Standing on the corniche of this elegant but faded city, it is easy to visualize an ancient panorama:
To the left, built on a small island in the harbor past the Temple of Poseidon, was the palace of the Ptolemaic queen, Cleopatra, who became known as history's most famous seductress.To the right was the Timonium, the royal lodge at the end of a jetty where Roman general Marc Antony withdrew in remorse after throwing away an empire in his obsessive love of Cleopatra.
Beyond were the old palace, private harbor and public gardens of the Ptolemys, the pleasure-loving dynasty that ruled Egypt for nearly 300 years.
And standing sentinel in the distance, at the entrance to the Portus Magnus, was the 500-foot-tall Lighthouse of Pharos, one of the Seven Wonders of the World.

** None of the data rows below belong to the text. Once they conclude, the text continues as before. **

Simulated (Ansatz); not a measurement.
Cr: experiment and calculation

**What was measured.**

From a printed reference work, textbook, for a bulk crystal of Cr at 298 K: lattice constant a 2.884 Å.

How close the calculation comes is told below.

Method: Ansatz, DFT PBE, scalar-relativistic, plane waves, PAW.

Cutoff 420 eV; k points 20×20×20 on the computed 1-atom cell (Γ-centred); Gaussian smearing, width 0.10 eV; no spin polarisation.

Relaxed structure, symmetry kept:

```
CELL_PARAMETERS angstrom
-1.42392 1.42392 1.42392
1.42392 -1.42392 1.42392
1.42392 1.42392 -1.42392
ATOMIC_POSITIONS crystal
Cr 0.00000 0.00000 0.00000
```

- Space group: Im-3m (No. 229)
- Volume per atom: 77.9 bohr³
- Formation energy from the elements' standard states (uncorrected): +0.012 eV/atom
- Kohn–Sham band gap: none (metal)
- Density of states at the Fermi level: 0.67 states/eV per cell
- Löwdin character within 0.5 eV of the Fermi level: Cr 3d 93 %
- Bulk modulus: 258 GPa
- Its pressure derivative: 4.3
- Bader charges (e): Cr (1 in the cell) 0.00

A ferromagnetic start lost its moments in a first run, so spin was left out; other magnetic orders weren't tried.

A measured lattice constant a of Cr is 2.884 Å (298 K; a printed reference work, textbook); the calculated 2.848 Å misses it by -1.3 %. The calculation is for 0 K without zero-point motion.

Now the city where Antony and Cleopatra lived and loved - the international crossroads that was the glittering and cosmopolitan Paris or New York of its day - is slowly being uncovered by a new breed of Egyptian and French archaeologists.
Instead of working with shovel, pick and trowel, their tools are underwater cameras and computers, scuba gear and vacuums capable of sucking away centuries of accumulated sand and sediment, revealing fallen columns, sphinxes, obelisks and other debris of the ancient city's architecture.
Late last year, an underwater archaeology team of the Egyptian Supreme Council for Antiquities, organized by French marine archaeologist Franck Goddio and sponsored by the Liechtenstein-based Hilti Foundation, announced it had completed the first underwater map of the city's Eastern Harbor, locating remnants of major buildings and thousands of artifacts from antiquity.
Having correlated their discoveries with a description of the city that Greek geographer Strabo wrote a few decades before the birth of Christ, scientists feel confident they have identified a substantial portion of the old Royal Quarter of Alexandria. It is, they say, a landmark discovery that will bring fresh insights into life of the Roman and Ptolemaic city.
The most prized find was a single paved island, now submerged, that almost certainly bore the palace of the later Ptolemaic rulers, including the dynasty's last sovereign, the alluring Cleopatra - lover of both Julius Caesar and Marc Antony. "She is still alive and living in this city," said Ahmed Abdul Fattah, director of Alexandria's Greco-Roman Museum. "You can never forget her."
The 380-yard-long island was where Strabo said it should be. On the seabed beside it are huge pieces of granite columns, some nearly 4 feet in diameter, with their capitals lying nearby.
"The size of these columns, their numbers - more than 2,000 pieces have been discovered so far - plus the other artifacts, statues and thrones: These are all proof that there was once a palace there, not an ordinary building," said Ibrahim Darwish, director of the underwater department in the Egyptian antiquities council.
The mortar used also marks it as Ptolemaic, as opposed to later Roman and Byzantine construction. Further proof is that some pieces had been brought as decoration from Pharaonic temples hundreds of miles to the south.
Besides the island, known as Antirrhodus, there is an important peninsula with remains of buildings, four piers and thousands of narrow-necked amphorae, jars used to carry wine or oil by the ancient Greeks and Romans. It seems the most likely site of Antony's last dwelling.
Within the harbor are several smaller ports, including one related to an older palace of the Ptolemys. There is also the submerged ancient coastline, beautifully paved and once lined by columns.
Before the mapping, an effort that required more than 3,500 dives, "we had a guess more or less about the site," Goddio said. "Now we will have proof and a perfect idea of these buildings."
Already sphinxes, stele, statues and obelisks have been found, usually covered over with sediment so they looked at first glance like rocks. But parts of the white pavement were kept free of dirt by the current, appearing now just at they looked in Cleopatra's day.
So far, divers have cleared off objects that look promising. But much more intensive explorations will begin this May.
"If we make a systematic exploration, we will find the foundations of all the temples and palaces," Goddio predicted.
Amazingly, Cleopatra's secrets were underwater only a stone's throw from the heavily trafficked 20th century corniche, hugging the Eastern Harbor in this city of 6 million.
Cleopatra's Alexandria is below the modern city by about 30 feet, Darwish said. Earthquakes in the fourth, 12th and 14th centuries sank the part of the city nearest the port and toppled the Pharos lighthouse into the sea. The Mediterranean flooded over it and, in a sense, preserved ancient Alexandria in time.
A worldwide symposium on marine archeology is to take place here in April, sponsored by the antiquities council, UNESCO and the University of Alexandria. A key topic will be whether to raise to the surface the objects found. Some archeologists favor leaving them, so as not to disturb the site.